©  Photo:

Gunpowder Works Museum in Frederiksværk | Gunpowder and Cannons for the whole family

The Gunpowder Works Museum is an exciting historical attraction for both adults and children. The gunpowder mills are lined up in the beautiful landscape along the canal that runs through Frederiksværk town.

The gunpowder mills are unique of their kind. They are lined up like pearls along both sides of the canal.

In more than a dozen well-restored buildings, you can see the old machinery at work - some powered by water wheels, others by electric motors. You get a good insight into the history of gunpowder production and learn that it was a dangerous occupation for the workers.

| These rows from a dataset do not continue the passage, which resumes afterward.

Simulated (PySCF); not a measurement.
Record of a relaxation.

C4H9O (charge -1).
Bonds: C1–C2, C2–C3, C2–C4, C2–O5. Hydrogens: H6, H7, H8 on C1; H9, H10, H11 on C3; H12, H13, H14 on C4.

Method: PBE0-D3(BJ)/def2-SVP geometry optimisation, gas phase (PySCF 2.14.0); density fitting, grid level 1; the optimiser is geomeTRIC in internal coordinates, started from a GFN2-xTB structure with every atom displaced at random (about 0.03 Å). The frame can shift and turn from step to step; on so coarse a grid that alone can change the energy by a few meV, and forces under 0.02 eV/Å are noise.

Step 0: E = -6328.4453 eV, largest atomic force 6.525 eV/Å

The risk of explosions can also be seen in the landscape itself - in the form of protective barriers and tall trees whose function was to catch debris and severed limbs when things went wrong. At first glance, it's hard to grasp that the history of the place has its origins in war, death, and tragedy.

Opening hours & admission

  • Monday: closed Tuesday - Sunday 11:00 a.m. - 4:00 p.m.
  • Season: May 4 to August 25, 2024, and week 42 from October 12 to 20, 2024.
  • Admission fee: 75.00 DKK | Children under 18 have free admission.

During the summer season - June, July, and August - there are free guided tours for children (and their escorts) every Sunday at 1:00 p.m. These tours last half an hour. Open during the autumn holiday week 42 Monday-Sunday from 11:00 a.m. to 4:00 p.m.


The gunpowder works were founded by Major General J.F. Classen in 1758. The factory produced gunpowder for military and civilian purposes for over 200 years and was in operation until 1965. It is a well-preserved cultural environment, contributing to Frederiksværk being named one of Denmark's 25 finest industrial monuments in 2007. Part of the area is home to private companies and many of the municipality's associations.

The oldest part of the gunpowder factory area is now a museum. A few steps from the gunpowder mills are two original complex parts, namely the Charcoal Burner and the Sulfur and Saltpeter Magazine, built in the 1760s. Nevertheless, gunpowder was produced here for Denmark's army and navy for more than 200 years. The work with gunpowder itself was also dangerous. It occasionally happened that a mill exploded and caused death and mutilation.

A much more festive aspect of the history is the use of gunpowder for hunting and fireworks. Many old machines are preserved and functional at the museum, and there is positive communication on all the topics related to gunpowder production - the composition, hydropower, working conditions, usage, etc.